The country is a party to the International Covenant on Civil and Political Rights.
A preliminary report by the Bahamas National Commission on Marijuana, leaked to media in December, included a recommendation to grant Rastafarians the right to use marijuana for religious purposes. A representative from the Rastafarian community participated in the commission. Prime Minister Hubert Minnis, whose party had a strong legislative majority, was an outspoken advocate of reforming marijuana laws. Parliament took no legal action on the recommendation by year’s end.

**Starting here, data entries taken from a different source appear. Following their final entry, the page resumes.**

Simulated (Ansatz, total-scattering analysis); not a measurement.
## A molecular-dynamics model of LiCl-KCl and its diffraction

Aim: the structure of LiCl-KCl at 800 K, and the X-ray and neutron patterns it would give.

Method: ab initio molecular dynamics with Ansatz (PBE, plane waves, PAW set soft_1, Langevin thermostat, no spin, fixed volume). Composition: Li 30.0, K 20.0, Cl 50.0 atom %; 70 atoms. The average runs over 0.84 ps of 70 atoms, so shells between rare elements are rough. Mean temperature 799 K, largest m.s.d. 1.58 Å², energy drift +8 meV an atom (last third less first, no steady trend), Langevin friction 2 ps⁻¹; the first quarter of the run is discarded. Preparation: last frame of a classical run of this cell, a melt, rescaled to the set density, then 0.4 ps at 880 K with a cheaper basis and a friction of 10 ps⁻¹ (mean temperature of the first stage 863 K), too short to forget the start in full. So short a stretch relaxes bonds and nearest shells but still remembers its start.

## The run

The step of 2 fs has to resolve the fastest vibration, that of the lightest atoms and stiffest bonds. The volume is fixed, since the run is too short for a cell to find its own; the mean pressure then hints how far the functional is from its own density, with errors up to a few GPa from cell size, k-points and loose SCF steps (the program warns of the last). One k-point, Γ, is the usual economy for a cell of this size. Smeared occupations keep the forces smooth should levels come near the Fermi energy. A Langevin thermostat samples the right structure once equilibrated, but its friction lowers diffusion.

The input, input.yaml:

During the year, Rastafarians said police continued to arrest them for possessing small quantities of marijuana used in ceremonial rituals and said prison authorities cut the dreadlocks of Rastafarian prisoners. In June a group of Rastafarians, citing articles of the constitution that provide for freedom of religion and freedom from discrimination, filed a writ in the Supreme Court seeking damages from – and the expungement from their records of – marijuana-related convictions.
In what observers termed was an effort to engage religious communities, whose members frequently commented on government social and economic policies, the government met regularly with the BCC to discuss societal, political, and economic issues. Additionally, the government engaged with the Muslim community to develop opportunities for non-Muslim students to learn about Islam by having students visit the Jamaa Ahlus mosque to speak with local Muslim leaders. A leader of the Jewish community praised the government for its general openness and solidarity, citing as an example the government’s support in allowing a nine-foot menorah to be displayed in downtown Nassau during Hanukkah.
The government continued to include Christian prayer in all significant official events. It was common for government officials and members of parliament to quote religious teachings during speeches, and senior government officials in their official capacities occasionally addressed assemblies during formal religious services.